Flanked by Republican lawmakers, Tom Schatz, president of Citizens Against Government Waste, unveiled the 27th edition of the Pig Book laying out how Congress approves billions of dollars in earmarks in government funding bills, including $9 million this year to quarantine fruit flies and almost $1 million to eradicate brown tree snakes in Guam.
“The 2019 pig book shows that Congress still has pork barrel fever and their only prescription has been more earmarks,” Schatz said. “Sadly, for the seventh time since Congress adopted an earmark moratorium in 2011, Citizens Against Government Waste has unearthed earmarks in the appropriations bills.”
The advocacy group undercover 282 earmarks in fiscal year 2019, adding up to a $15.3 billion cost to American taxpayers.
Those figures represent a 22 percent increase in earmarks over fiscal year 2018 when taxpayers funded 232 earmarks.
The report also noted: “The increase in pork-barrel spending occurs behind closed doors and hidden from taxpayers. There are no names of legislators attached to each earmark and limited information on where and how the money will be spent.”
Some examples of earmarks identified by CAGW include:
- $1.8 billion for seven earmarks for the F-35 Joint Strike Fighter, including eight additional planes for the Air Force, six for the Navy, and two for the Marine Corps. In development for nearly 18 years and eight years behind schedule, total acquisition costs now exceed $428 billion, nearly double the initial estimate of $233 billion. A 2019 DOD Selected Acquisition Report noted that the F-35’s lifetime operation and maintenance costs will total approximately $1.2 trillion, the most expensive weapon system in U.S. history.
- $65 million for the Pacific Coastal Salmon Recovery Fund. For the third consecutive year, President Trump’s budget recommended eliminating its funding because it favors state, local, and/or industry interests, and are “not optimally targeted … favor certain species and geographic areas over others,” and do not direct funds to programs and projects that have “the greatest need or potential benefit.”
- $12 million for the aquatic plant control program (largest amount ever). Since FY 1994, aquatic plant control projects have been earmarked by Sen. Minority Leader Chuck Schumer (D-N.Y.), Sen. Patrick Leahy (D-Vt.), and then-Sen. Jeff Sessions (R-Ala.).
“This is crazy,” Sen. Rand Paul (R-KY) said after he and other members of Congress posed for a photo with Faye, a miniature pig dressed in red, white and blue who also attended the press conference.
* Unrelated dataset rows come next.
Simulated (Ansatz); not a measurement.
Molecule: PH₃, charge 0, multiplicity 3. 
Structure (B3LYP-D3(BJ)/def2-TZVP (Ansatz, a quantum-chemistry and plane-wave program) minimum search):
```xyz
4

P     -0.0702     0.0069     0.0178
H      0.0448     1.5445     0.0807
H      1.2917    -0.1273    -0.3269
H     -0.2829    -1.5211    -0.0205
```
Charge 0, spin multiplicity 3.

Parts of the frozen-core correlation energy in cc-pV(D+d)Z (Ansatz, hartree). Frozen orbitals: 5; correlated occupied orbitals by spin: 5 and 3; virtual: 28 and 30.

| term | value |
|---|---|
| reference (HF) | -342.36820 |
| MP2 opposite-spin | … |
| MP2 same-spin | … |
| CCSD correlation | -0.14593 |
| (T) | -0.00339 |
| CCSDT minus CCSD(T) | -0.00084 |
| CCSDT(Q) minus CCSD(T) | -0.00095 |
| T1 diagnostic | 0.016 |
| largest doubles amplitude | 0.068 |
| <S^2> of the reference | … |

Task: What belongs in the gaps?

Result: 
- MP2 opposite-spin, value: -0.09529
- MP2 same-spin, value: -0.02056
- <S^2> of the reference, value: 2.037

Paul said that lawmakers trying to cut earmarks from the appropriation process dates back to Sen. William Proxmire (D-WI), who gave out a Golden Fleece award for the worst wasteful government spending in the 1970s, which included a $50,000 study to find out what makes people happy.
Paul said Congress should cut back on its funding oveall to end earmarks and other wasteful spending.
“The reason why we still have waste forty years after William Proxmire, 27 years after Citizens Against Government Waste were doing this — the reason we they still have waste is we keep giving the people wasting it more money,” Paul said. “Give them less money and they’ll waste less.”
Tim Burchett (R-TN) was more direct about where he thinks pork belongs.
“The only place pork is good is on ribs and on a bun,” Burchett said.
Schatz praised Senate Republicans at the press conference for introducing a motion last month to permanently ban earmarks.
“One of the best ways to clean up Washington’s addiction to waste is for Congress to enact a permanent, statutory ban on earmarks,” Schatz said.